Triptych showing pictures of explosion, Netanyahu and rubble
Illustration by Allison Zaucha / The Atlantic. Sources: Rabih Daher / AFP / Getty; Sean Gallup / Getty; Abed Rahim Khatib / Anadolu / Getty

Despite the thunder of the bombs in Lebanon; despite the stunning assassination of Hezbollah leader, Hassan Nasrallah; despite the suddenly renewed image of omniscient Israeli intelligence and a boost in domestic popularity for Prime Minister Benjamin Netanyahu, the war in Gaza has not ended. Hamas still holds 101 Israeli hostages, dead or barely alive. Gaza is devastated—nine out of 10 of its people displaced, by one estimate. Netanyahu’s government still has no announced plan for who will rule Gaza on the day after the fighting ends, or for how it will end. Fighting the war that you prepared for is not a solution for the war you refused to see coming.

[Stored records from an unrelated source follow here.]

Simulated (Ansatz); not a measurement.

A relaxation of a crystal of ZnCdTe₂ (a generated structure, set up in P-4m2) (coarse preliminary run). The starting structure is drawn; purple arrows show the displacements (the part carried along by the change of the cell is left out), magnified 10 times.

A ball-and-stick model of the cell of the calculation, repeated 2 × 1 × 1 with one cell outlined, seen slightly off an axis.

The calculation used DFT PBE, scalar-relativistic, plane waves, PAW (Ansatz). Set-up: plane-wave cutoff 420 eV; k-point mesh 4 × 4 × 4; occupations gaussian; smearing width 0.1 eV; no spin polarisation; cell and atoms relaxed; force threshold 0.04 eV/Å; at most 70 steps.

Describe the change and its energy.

After Israel’s 2006 war with Hezbollah, which was widely regarded as a debacle, Israel stepped up its espionage efforts with both human and electronic sources. According to a Financial Times report, Hezbollah expanded its numbers to fight on the side of Bashar al-Assad’s regime in the Syrian civil war and checked its recruits less carefully. That allowed Israel to plant spies and recruit Hezbollah members as sources. Unit 8200 of Israeli military intelligence, responsible for electronic spying, reportedly processed information from hacked cellphones, Lebanese security cameras, and home electronics. That long-running effort made Hezbollah stunningly vulnerable.

Consider the pager explosions on September 17, which signaled the sudden escalation between Israel and Hezbollah. Israeli intelligence agencies apparently not only knew that their Lebanese Shiite enemy intended to buy thousands of the small low-tech devices for its operatives; they knew early enough to create a Hungarian shell company, which acquired a license to make Taiwanese pagers. They had enough advance notice to either booby-trap the gadgets or manufacture them from scratch. And they presumably knew exactly which Hezbollah agent would be shopping for them, likely under an assumed identity.

So Israel was ready to fight in Lebanon. Did it need to? Certainly it had a casus belli: Since October 8, 2023, Hezbollah has steadily fired rockets and drones into northern Israel in support of Hamas. This was not full-scale war—but an estimated 60,000 Israelis from the area closest to the border are displaced elsewhere in the country.

The obvious way to restore quiet in the north might have been for Netanyahu’s government to reach a cease-fire in Gaza. Hezbollah’s stated reason for shooting would then vanish. Whether the group would have stood down isn’t certain—but Netanyahu never tested the possibility, and in fact seemed intent on avoiding it.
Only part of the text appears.